Red is often associated with passion, love, and danger, and it is also the color of one of the most precious gemstones in the world: rubies. So what makes rubies so red? And why are they sometimes referred to as “pomegranates”? Let’s find out.
Before we find out, some background on Rubies
For starters, rubies are one of the hardest gemstones, which makes them durable and perfect for everyday wear. They are also scratch resistant, so you don’t have to worry about them getting damaged easily.
Ruby is the birthstone for July and the gem for the 15th and 40th anniversaries. Mogok, a town in northern Myanmar, is famous worldwide for its rubies. Burmese rubies are distinguished by their pure red color and translucent appearance. In Sanskrit, ruby is ratnaraj, which means “the king of gems”. In Thailand, the ruby is called tabtim, which means pomegranate, because the gem’s red color resembles the colored flesh of a pomegranate.
In terms of color, rubies can vary from light pink to dark red. The most valuable rubies are the ones that are typically the darkest red. The ruby’s deep red color is often called Pigeon’s Blood. Rubies with this color are scarce and considered the most valuable.
Chemical composition of rubies, and what makes them red.
Rubies typically have a higher refractive index than other gemstones, meaning they have more incredible sparkle and fire. It is determined by the ruby’s chemical composition and crystal structure.
Ruby is a variety of the mineral corundum or aluminum oxide. In its purest form, the mineral corundum is colorless. Some trace elements in rubies include iron, titanium, magnesium, and calcium. But none of them is responsible for the intense red color in rubies!

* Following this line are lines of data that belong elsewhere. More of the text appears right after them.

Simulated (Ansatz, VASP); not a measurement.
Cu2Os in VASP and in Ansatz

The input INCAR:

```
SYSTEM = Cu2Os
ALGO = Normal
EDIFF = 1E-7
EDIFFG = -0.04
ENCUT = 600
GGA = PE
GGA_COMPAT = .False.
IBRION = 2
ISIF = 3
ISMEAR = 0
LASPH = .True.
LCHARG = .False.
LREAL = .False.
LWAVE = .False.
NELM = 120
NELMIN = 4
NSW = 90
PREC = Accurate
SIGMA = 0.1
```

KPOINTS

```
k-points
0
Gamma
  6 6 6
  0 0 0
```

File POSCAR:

So which is the trace element that makes rubies red? Aluminum and oxygen form the base of all rubies, and it’s the presence of chromium that give rubies their color! It ranges from an orangey red to a purplish tone. Some rubies are redder than others because they have a higher chromium content. The more chromium, the more intense the red color. The chemical makeup of a typical ruby is Al2O3•Cr.
Ruby is one of the most popular gemstones for jewelry.
Ruby is the second hardest gemstone after diamond. It is an excellent gemstone for all types of jewelry due to its durability, higher refractive index, and availability in many colors – from traditional red to pink, orange, and even blue.